If you have a specific category $\mathbf{C}$ in mind, and there are natural candidates for $\Sigma$ and $E : \mathbf{C} \to \mathbf{Alg}(\Sigma)$ whose image is not closed by H or S or P, then this only means that you cannot see $\mathbf{C}$ as the full subcategory some $\Sigma$ structures verifying some equations. But this says nothing about other choices of a signature $\Sigma$ and an encoding $E$ ...

Vincent Moreau (Aug 02 2024 at 01:31):

This is a thought that I developed a bit in isolation, against the usual claims regarding the HSP theorem. Therefore, if someone sees something wrong, please tell me!

Chris Grossack (they/them) (Aug 02 2024 at 05:08):

Sure, but this is a kind of different question! I agree that HSP is more useful if you know in advance what your signature is. But for the kinds of algebraic structures on encounters in practice (or at least, the algebraic structures which classical universal algebraists encountered in practice) you usually have a signature in mind already!

Chris Grossack (they/them) (Aug 02 2024 at 05:10):

This makes me wonder, though -- is there a class of structures which is equational with respect to one signature but not another? The answer is probably yes, but I'm about to go to bed, and we're quickly reaching the outer edges of my universal-algebraic knowledge

Vincent Moreau (Aug 02 2024 at 05:11):

I think that you can take groups and encode them as monoids. This gives you a full subcategory, but it is not stable by subobjects (in the category of monoids). However, if you add the inverse in the signature, it is equational :)

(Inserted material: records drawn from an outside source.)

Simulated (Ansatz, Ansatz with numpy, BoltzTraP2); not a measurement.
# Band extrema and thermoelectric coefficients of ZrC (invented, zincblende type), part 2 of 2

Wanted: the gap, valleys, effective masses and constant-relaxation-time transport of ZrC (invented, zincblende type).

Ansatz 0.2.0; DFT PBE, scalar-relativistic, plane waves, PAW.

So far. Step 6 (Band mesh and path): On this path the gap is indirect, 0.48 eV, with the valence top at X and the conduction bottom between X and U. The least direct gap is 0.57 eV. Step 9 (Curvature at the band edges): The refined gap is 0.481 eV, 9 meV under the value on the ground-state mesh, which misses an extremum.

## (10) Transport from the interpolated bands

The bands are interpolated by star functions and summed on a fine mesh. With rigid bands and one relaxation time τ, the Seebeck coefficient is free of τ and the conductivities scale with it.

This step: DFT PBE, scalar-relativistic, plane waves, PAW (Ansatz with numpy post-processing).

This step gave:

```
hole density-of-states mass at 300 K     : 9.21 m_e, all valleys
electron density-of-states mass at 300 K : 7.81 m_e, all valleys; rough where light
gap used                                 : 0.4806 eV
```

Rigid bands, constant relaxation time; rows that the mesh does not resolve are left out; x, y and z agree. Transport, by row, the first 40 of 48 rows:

Chris Grossack (they/them) (Aug 02 2024 at 05:11):

This is a more down-to-earth version of the problem you bring up @Vincent Moreau where we think of embedding some abstract category into a category of structures for some signature. But maybe this is down-to-earth enough that some old universal algebraist has thought about it

Chris Grossack (they/them) (Aug 02 2024 at 05:12):

oh wow, that's a really easy example! Thanks ^_^. I guess in that case the equational closure is probably all monoids, right? Being cancellative isn't an equational property

Chris Grossack (they/them) (Aug 02 2024 at 05:13):

yeah, because a free group contains a free monoid as a submonoid, and then you get everything by quotients

Vincent Moreau (Aug 02 2024 at 05:14):

Ah yes, indeed!

Ralph Sarkis (Aug 02 2024 at 06:07):

Steve Awodey said:

The HSP Theorem is a proto-version of Lawvere's theorem that the algebras for a finitary monad on Set are (equivalent to) the finite-product-preserving, Set-valued functors on the dual of the finitely generated free algebras. This theorem doesn't require that we know the signature in advance.

You also need that finitary monads on $\mathsf{Set}$ are precisely the free algebra monads for finitary algebraic theories right? Does the theorem you state already entail this? Or maybe you are saying that the essence of the HSP theorem isn't really about syntax and equations, and we should see this essence in Lawvere's formulation.

Steve Awodey (Aug 03 2024 at 18:28):

Ralph Sarkis said:

Steve Awodey said:

The HSP Theorem is a proto-version of Lawvere's theorem that the algebras for a finitary monad on Set are (equivalent to) the finite-product-preserving, Set-valued functors on the dual of the finitely generated free algebras. This theorem doesn't require that we know the signature in advance.

You also need that finitary monads on $\mathsf{Set}$ are precisely the free algebra monads for finitary algebraic theories right? Does the theorem you state already entail this?

that follows. See e.g. Theorem 1.2.19 in these notes - or many other places.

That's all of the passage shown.